[Ground-station] half-precision floats?

[Phil Karn]

Does anybody have experience with (or opinions about) using
half-precision 16-bit floating point? It was developed for computer
graphics but I think they might be useful in SDRs.

It's a fairly recent addition to IEEE-754 floating point, and newer x86
processors have instructions to convert between them (which you'd only
use as an interchange or storage format) and 32- and 64-bit floats
(which you'd still use for computation). There's a sign bit, a 5 bit
binary exponent and 10 bit mantissa with an implicit leading '1' (when
normalized).

Ordinary 16-bit integers have a dynamic range of about 100 dB, which is
plenty for most RF A/Ds. But most radio receivers need more than 100 dB
of dynamic range, so you need an analog AGC ahead of the A/D.

That raises of the question of how to pass the analog gain settings
downstream with the (scaled) sampled data. This is useful for displaying
(roughly) absolute signal levels to the user and avoiding unnecessary
pumping of the digital AGC operating on the final, filtered signal.

I currently pass the analog gain settings as metadata with each packet
of 16-bit integer I/Q samples on the IP multicast stream from front end
module to receiver module. The latter converts to single precision float
for processing, applying those gain settings so I can work with 32-bit
floating point samples that reflect absolute signal levels irrespective
of the analog AGC settings (assuming those gains are accurate, of course
-- but that's another topic). All this is working very well.

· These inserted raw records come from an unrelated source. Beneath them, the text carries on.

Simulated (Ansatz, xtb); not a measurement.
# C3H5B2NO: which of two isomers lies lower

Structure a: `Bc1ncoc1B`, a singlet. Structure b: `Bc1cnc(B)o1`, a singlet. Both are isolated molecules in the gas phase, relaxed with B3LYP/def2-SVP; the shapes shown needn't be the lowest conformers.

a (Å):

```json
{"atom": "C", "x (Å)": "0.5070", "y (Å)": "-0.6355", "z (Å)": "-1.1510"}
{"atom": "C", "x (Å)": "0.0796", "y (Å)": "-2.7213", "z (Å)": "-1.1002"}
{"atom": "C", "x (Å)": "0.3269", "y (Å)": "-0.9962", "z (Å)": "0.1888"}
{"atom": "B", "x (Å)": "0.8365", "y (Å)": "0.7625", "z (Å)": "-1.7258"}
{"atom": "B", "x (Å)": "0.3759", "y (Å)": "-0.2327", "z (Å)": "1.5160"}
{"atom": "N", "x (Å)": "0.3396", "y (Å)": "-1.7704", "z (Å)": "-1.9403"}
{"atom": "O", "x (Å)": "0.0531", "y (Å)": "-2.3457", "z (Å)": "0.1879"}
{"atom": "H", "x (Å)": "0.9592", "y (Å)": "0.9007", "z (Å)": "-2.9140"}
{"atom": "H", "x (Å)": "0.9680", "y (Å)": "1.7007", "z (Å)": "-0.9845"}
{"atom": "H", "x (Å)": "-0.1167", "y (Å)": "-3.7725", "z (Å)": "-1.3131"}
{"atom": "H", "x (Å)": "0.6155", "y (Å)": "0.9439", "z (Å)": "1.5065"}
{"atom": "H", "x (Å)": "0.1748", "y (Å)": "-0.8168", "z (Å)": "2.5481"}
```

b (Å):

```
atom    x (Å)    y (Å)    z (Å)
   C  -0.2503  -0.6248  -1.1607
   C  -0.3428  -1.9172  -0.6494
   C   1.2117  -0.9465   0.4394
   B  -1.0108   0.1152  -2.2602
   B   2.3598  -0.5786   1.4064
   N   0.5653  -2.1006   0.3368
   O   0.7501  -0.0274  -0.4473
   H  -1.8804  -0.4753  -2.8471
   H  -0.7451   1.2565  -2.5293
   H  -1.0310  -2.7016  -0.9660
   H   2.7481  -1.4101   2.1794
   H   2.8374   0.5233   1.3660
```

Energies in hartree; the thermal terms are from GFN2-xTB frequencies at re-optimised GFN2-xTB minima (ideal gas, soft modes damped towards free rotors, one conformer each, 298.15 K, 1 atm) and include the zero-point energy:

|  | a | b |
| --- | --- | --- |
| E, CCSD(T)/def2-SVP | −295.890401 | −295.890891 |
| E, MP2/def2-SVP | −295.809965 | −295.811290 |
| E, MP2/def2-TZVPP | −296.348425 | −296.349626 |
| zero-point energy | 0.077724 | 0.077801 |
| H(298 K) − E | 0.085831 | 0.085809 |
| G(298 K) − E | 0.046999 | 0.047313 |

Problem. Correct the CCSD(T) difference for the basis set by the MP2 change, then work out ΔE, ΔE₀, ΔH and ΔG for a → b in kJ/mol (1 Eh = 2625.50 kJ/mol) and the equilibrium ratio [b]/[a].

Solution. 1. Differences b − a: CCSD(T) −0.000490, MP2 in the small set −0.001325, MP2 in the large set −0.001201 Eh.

If I used floating point as my I/Q exchange format, I could apply those
gain settings directly to each sample and eliminate the explicit
metadata. But 32-bit single-precision floats would double the network
bit rate, and that's a significant penalty. Hence my interest in 16-bit
floats. (In either case there's a hardware-dependent timing skew between
analog gain changes and when they actually take effect on the A/D
output. This seems best done close to the A/D, i.e., on the sending end
of the I/Q multicast stream. Incorporating the gain settings into
floating point samples would allow gain changes on other than packet
boundaries.)

I see only one drawback: a 16-bit half-precision floating point
obviously cannot have the same 100 dB *instantaneous* (spur-free)
dynamic range as a 16-bit integer. If you consider only normalized
mantissas with 11 bits, the spur-free range would be about 68 dB. But
floating point numbers can be non-normalized, so I'm not sure how to
compute the ENOB (effective number of bits).

Few (if any) A/Ds have an ENOB anywhere close to 16 bits anyway. OTOH,
to keep network traffic down I will often transfer some highly decimated
sample streams with much higher ENOBs than the A/Ds producing them.
Hence my dilemma.

So, are 16-bit floats usable for SDR I/Q sample exchange?

Phil